Returning to Metropolis, we get a pointless scene where Vaughn and his cronies are skiing on a fake snow-hill on top of a skyscraper, as Gus tells the story of how Superman saved Colombia’s crops, you know, because telling about it is a lot more effective than showing it. Actually, given how poorly this movie handles, well, everything, it probably is more effective. So the eye-candy chick, sort of Vaughn’s version of Miss Teschmacher, comes up with the idea of kryptonite out of thin air, because see, she’s a genius and everyone knows kryptonite kills Superman, right? Why is she a genius? I don’t know. She spends half the movie being a blithering idiot and then saying things that qualify her as this idiot world’s brightest individual. It’s so asinine, that Richard Pryor then skis off the skyscraper to plummet to his doom.

The End.

Well, no, but that would have been better. He survives skiing off the skyscraper, ‘comically’ by skiing down an incline and landing in the street and sort of shuffling through traffic. Seems plausible. He is now assigned to finding kryptonite in space with the weather satellite and reading its molecular contents with a laser so they can synthesize some kryptonite with which to kill Superman. That is the actual, scientific basis of the plot. Then, Superman has gone back to Smallville to go to a little boy’s birthday (did Mort Weisinger write this script, seriously, from beyond the grave or something?) and they give him the key to the city in a giant ceremony and then Richard Pryor shows up in a military jeep dressed up as a general and ‘awards’ Superman a big ol’ chunk of kryptonite, which he accepts graciously and shows no ill effects. Oh, but I’m glossing over the best part, Pryor doing a comedy general speech where he says ‘God has given us one of the greatest gifts in the world! CHEMICALS! We cannot afford a chemical plastics gap!’ I guess we can’t.

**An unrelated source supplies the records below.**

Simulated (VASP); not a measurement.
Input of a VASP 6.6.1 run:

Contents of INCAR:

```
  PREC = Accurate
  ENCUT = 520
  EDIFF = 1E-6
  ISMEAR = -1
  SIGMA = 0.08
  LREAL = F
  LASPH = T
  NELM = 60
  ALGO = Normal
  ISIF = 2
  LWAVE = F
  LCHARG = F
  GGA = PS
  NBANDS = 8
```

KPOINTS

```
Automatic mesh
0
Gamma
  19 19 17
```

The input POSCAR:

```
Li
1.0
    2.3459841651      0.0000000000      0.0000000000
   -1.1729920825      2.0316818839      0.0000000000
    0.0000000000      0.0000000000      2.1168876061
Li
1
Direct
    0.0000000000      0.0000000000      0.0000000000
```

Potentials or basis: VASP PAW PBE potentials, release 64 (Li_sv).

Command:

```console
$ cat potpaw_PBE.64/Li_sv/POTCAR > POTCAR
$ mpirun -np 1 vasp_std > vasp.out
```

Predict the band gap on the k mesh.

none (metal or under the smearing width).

So this fake kryptonite doesn’t kill Superman, but it does make him go crazy and stop being a hero. Vaughn admonishes Gus ‘I ask you to kill Superman and you’re telling me you couldn’t do that one simple thing’ and drops the phone in disgust. Camp as a row of tents, I say thee. So Superman goes over to Lana’s house and someone phones her house to get Superman to save some people and he says, ‘There’s no rush.’ ‘But the bridge…’ Lana says. ‘Oh, it’s okay, I always get there in time.’ Then, he doesn’t get there in time, and since he doesn’t really care, he goes to Italy and straightens up the Leaning Tower of Pisa on a lark, then blows out the Olympic ‘eternal flame.’ Vaughn gets his eye-candy to get up in the Statue of Liberty and pretend to be a jumper to seduce Superman. She says for her love he must destroy the last oil tanker not controlled by Vaughn (oh yeah, he got Pryor to hack some other computer and control all of the world’s oil or something, it doesn’t matter). So Superman intercepts the tanker and tears a big hole in it creating a massive, environmentally destructive oil slick. By this point, he is haggard, stubbly, and his uniform is filthy. In the next scene, he’s drunk and hanging out in a bar, flicking beer-nuts at the bottles at high velocities to break them, then melting the mirror with his heat vision. ‘Hey look!’ someone in the crowd shouts, ‘Superman’s drunk!’ Thanks, guy. Lana Lang is fortunately in Metropolis visiting with her really annoying kid, who starts shouting encouragement to the ’sick’ Superman, and we’re treated to being inside Superman’s thoughts as the kid’s inane chatter fills his head for a couple minutes as he flies away in a rage. I’d fly away in a rage too.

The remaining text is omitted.